Kōrero: Unions and employee organisations

Whārangi 7. Unions after 1960

Ngā whakaahua me ngā rauemi katoa o tēnei kōrero

By 1960 all New Zealand unions had a full-time paid secretary; and large unions often had one in each main district. An increasing number of unions covered several occupations and had to try and provide adequate representation for each of them.

The unions’ influence with the government and employers was shrinking. In 1968 the unions failed to prevent the government from making a nil wage order, meaning that, in spite of rising inflation, wages for all unions remained static for that year. This defeat meant that the 80-year-old arbitration system was doomed. Unions turned instead to more confrontational tactics such as stop-work meetings, one- or two-day ‘lightning’ strikes and working to rule. The 1970s was the decade with the largest number of industrial disputes in New Zealand’s history.

Women and Māori

A growing number of New Zealanders had come to view unions as selfish and narrow-minded, prepared to inconvenience the public to achieve their demands. Feminists and Māori activists also criticised unions for inadequately representing women and Māori.

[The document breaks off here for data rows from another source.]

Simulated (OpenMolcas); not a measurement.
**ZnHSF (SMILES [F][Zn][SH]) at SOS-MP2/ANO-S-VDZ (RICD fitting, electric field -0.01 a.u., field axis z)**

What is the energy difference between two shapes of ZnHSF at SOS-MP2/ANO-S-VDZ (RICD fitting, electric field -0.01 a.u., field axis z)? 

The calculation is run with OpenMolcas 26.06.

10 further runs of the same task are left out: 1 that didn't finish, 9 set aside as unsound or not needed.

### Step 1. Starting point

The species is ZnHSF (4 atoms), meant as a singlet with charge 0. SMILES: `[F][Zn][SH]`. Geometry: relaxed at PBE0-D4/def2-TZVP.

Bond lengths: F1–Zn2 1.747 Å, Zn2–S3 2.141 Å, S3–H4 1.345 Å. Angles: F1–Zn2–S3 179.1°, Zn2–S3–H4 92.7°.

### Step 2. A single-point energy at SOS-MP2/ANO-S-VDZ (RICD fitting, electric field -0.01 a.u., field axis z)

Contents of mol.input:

In 1975 the Working Women’s Council was formed, led by Sonja Davies. Two years later it issued the Working Women’s Charter, a bill of rights for working women. In 1978 Davies won a seat on the executive of the Federation of Labour (FoL). Joyce Hawe, the first Māori woman, followed in 1981. In 1986 a large hui (meeting) of Māori unionists, and representatives from other organisations, laid down conditions for remaining within existing unions. So did radical feminists. As well as traditional union concerns, wider social issues such as the Vietnam War and apartheid were now hotly debated at FoL conferences.

Unions on the defensive

In the early 1980s unemployment rose as two key industries, textile-clothing manufacture and freezing works, were restructured. Te Roopu Rawakore, a national organisation representing unemployed people and beneficiaries, with a membership of around 100,000, challenged the unions with failing to protect their members from the economic changes.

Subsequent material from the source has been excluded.